Trump and Turkey’s Erdogan Have White House Meeting, Runs Overtime
Nov. 13, 2019 (EIRNS)—The meeting at the White House between President Donald Trump and Turkish President Recep Tayyip Erdogan went about an hour longer than scheduled, but Trump stressed with reporters afterwards that Turkey is a vital ally of America, a vital part of NATO, and is key to U.S. military trade because it buys American equipment through the Foreign Military Sales program and contributes to U.S. defense programs. Trump called Turkey’s purchase of the Russian S-400 air defense system a “serious challenge,” which the two Presidents discussed today. He reported that he and Erdogan have agreed that America and Turkish foreign ministers and national security advisers work on resolving the S-400 issue. The U.S.-Turkish alliance can be a force for peace and stability in the world, Trump said.

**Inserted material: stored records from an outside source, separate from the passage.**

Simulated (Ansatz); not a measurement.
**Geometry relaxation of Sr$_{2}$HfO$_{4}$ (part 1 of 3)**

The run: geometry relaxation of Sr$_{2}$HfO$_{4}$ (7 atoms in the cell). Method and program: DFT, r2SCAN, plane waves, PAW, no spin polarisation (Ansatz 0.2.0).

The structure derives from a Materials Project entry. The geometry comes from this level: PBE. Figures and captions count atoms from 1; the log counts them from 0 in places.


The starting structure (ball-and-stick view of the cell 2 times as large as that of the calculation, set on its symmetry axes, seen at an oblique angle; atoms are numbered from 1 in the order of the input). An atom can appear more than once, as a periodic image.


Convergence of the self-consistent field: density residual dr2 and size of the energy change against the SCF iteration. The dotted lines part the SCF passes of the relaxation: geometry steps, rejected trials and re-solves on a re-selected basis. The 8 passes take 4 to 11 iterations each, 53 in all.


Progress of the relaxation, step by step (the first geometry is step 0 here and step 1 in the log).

Erdogan, for his part, called their talks “comprehensive and sincere,” and said that Turkey is determined to open a new page in U.S.-Turkish relations. He said that he and Trump have a mutual understanding on countering terrorism, that Turkey is committed to the Oct. 17 U.S.-Turkish agreement on removing the once U.S.-backed Kurdish YPG militia from the Syrian border—he considers it allied to the separatist Kurdistan Workers Party (PKK) in Turkey—but that certain parties are trying to “dynamite” the U.S.-Turkish relationship in this regard. On the F-35/S-400 issue, Erdogan said that “only dialogue can help us overcome this test.” In that context, he said that Turkey is willing to purchase the American Patriot air defense system as long as Turkish conditions are met.
Before turning to take reporters’ questions, Trump stated that five Republican Senators, Jim Risch of Idaho, Ted Cruz of Texas, Lindsey Graham of South Carolina, Rick Scott of Florida, and Joni Ernst of Iowa, attended the meeting with Erdogan by invitation. “We had a frank discussion,” Trump said.
Prior to Erdogan’s arrival at the White House, the Washington Post reported that Trump had sent a letter to the Turkish head of state, last week, proposing that with continued adherence to ceasefire along the Syrian border, sanctions over the S-400 purchase could be avoided and a trade deal between the countries could be agreed upon. This “infuriates” Congressional Democrats says the Post, quoting a particularly vituperative Sen. Chris Van Hollen of Maryland saying that this was “absolutely shameful.”